Hawala has remained widely used despite the emergence of modern banking. Today, it mainly facilitates remittances and serves the unbanked. It’s hard to measure its size and prevalence. A cautious World Bank paper cites a rigorous study that found that hawala payments “account for up to 15 percent of small-scale trade between India and Bangladesh.” A less conservative academic paper cites a 2003 study finding that informal transfer systems like hawala account for $100-$300 billion in annual flows, an Interpol estimate from the same year that almost 40% of India’s GDP moves through the hawala system, and the Pakistani finance minister claiming in 2000 that only one sixth of Pakistani money transfers went through traditional banks.
The main advantage that has kept hawala relevant is cost. Like Bitcoin, hawala avoids the expensive overhead of banks. Further, hawaladar’s ability to profit off lending by arbitraging the difference between the official and black market exchange rate (in countries artificially trying to control the value of their currency) and other tactics allow them to charge low fees.
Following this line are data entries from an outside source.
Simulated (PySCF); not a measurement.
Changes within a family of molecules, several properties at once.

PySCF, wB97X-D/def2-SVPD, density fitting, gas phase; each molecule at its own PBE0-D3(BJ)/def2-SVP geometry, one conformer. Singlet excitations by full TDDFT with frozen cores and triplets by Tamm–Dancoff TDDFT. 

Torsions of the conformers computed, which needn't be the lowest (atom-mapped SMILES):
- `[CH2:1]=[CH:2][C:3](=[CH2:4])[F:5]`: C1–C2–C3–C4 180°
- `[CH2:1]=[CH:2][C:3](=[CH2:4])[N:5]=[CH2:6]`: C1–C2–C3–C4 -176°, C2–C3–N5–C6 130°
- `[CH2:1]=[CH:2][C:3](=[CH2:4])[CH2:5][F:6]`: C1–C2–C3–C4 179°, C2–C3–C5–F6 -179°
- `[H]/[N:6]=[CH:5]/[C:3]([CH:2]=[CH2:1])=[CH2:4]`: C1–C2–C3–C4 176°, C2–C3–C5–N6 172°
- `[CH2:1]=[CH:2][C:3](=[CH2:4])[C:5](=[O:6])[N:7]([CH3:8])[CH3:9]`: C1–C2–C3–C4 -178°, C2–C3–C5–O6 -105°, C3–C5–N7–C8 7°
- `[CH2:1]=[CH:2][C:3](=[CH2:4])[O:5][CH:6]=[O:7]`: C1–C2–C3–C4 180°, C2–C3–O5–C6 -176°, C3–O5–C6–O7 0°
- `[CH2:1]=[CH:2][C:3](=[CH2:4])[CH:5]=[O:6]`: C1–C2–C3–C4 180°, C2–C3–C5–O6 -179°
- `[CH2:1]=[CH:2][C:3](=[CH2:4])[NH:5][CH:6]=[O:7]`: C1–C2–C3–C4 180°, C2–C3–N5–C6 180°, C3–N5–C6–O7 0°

Bypassing all that bureaucracy allows hawala transfers to happen fast — sometimes within a few hours. It is also easier for illiterate and uneducated workers to use, and often more approachable as brokers tend to come from the same country or ethnicity as their customers.
Its versatility also makes it the sole option in places where banks don’t operate. Hawala brokers are the only financial system known to the “unbanked” in many rural areas, disaster zones, or conflict areas. Hawala persisted in Afghanistan during Taliban rule and in war ridden parts of Somalia. International organizations often use hawaladars to access money after natural disasters when banks are closed.
So while Andreessen hopes Bitcoin can improve remittances and help the unbanked, hawala has long been doing so for people from the Middle East, North Africa, and parts of South Asia and the Horn of Africa.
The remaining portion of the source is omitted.